Re: Slow count(*) again...

From: Tom Lane <tgl(at)sss(dot)pgh(dot)pa(dot)us>
To: Mladen Gogala <mladen(dot)gogala(at)vmsinfo(dot)com>
Cc: "david(at)lang(dot)hm" <david(at)lang(dot)hm>, Craig Ringer <craig(at)postnewspapers(dot)com(dot)au>, Vitalii Tymchyshyn <tivv00(at)gmail(dot)com>, "pgsql-performance(at)postgresql(dot)org" <pgsql-performance(at)postgresql(dot)org>
Subject: Re: Slow count(*) again...
Date: 2010-10-12 17:07:58
Message-ID: 27107.1286903278@sss.pgh.pa.us
Views: Raw Message | Whole Thread | Download mbox | Resend email
Thread:
Lists: pgsql-hackers pgsql-performance

So I spent a bit of quality time with oprofile this morning, and found
once again that there's no substitute for having actual data before
theorizing.

Test case software: current Git HEAD (plus one code change explained
below), compiled with --enable-debug to support oprofile, cassert off;
no other special configure options. Running on current Fedora 13 (gcc
4.4.4 in particular). All postgresql.conf options are out-of-the-box.

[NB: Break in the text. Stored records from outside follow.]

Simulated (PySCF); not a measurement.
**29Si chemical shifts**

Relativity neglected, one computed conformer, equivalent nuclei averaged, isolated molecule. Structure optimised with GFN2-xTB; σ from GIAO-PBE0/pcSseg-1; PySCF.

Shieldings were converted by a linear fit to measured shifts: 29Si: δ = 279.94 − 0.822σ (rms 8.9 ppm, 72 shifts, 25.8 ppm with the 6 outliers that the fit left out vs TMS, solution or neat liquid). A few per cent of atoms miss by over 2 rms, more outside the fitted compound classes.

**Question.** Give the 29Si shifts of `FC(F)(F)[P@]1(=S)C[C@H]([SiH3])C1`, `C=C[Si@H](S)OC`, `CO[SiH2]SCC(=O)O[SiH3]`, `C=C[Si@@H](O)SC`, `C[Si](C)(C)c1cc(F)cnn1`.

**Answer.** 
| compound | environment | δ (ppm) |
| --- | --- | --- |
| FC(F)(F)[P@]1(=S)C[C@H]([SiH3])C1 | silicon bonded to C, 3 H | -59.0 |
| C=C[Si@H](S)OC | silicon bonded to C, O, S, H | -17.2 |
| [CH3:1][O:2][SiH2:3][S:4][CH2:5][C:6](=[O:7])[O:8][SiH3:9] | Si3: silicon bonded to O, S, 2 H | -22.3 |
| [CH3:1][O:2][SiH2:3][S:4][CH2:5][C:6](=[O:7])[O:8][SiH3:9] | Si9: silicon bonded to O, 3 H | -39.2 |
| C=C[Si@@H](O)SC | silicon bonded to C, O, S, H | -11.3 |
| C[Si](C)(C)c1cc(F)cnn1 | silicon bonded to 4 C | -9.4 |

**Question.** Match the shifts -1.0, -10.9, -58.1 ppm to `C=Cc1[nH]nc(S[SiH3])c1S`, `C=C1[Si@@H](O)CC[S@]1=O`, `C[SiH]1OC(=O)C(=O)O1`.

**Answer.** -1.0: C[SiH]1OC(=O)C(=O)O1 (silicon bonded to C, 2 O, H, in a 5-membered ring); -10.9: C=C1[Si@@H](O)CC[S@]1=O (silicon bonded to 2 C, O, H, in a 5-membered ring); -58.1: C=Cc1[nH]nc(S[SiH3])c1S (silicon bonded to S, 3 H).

Test case hardware: recently purchased mid-grade desktop, dual Xeon
E5503 processors (Nehalem cores, 2GHZ), 4GB DDR3-800 RAM, no-name
SATA disk.

Test query: "select count(*) from t" where t has 4 nonnull integer
columns and 81920000 rows, occupying 3459MB. I chose that size
specifically to fit into available RAM, so that on repeated executions
no physical I/O will occur.

On this setup I find that "select count(*)" runs in about 7.5sec when
the data is fully cached in RAM, for a scanning speed of 460MB/sec.
This is well in excess of what the machine's disk hardware can do:
bonnie++ rates the machine's disk read speed at 152MB/sec. So in theory
PG should be able to completely saturate the disk when processing a table
bigger than RAM. In reality the test case run time if I've just flushed
cache is about 28sec, working out to a scan rate of 123MB/sec. I expect
if I'd bothered to tune the kernel readahead parameters as outlined
earlier in this thread, I could get to 150MB/sec.

Now of course this disk setup is far from industrial strength, but the
processor isn't what you'd put in a serious database server either (in
particular, its available memory bandwidth is well behind the curve).
Also, the table is pretty narrow (only 16 payload bytes per row), and
any wider test table would show a pretty much linear scaling of achievable
scan rate versus table width. So I don't see much support here at all
for the notion that we scan slower than available disk bandwidth.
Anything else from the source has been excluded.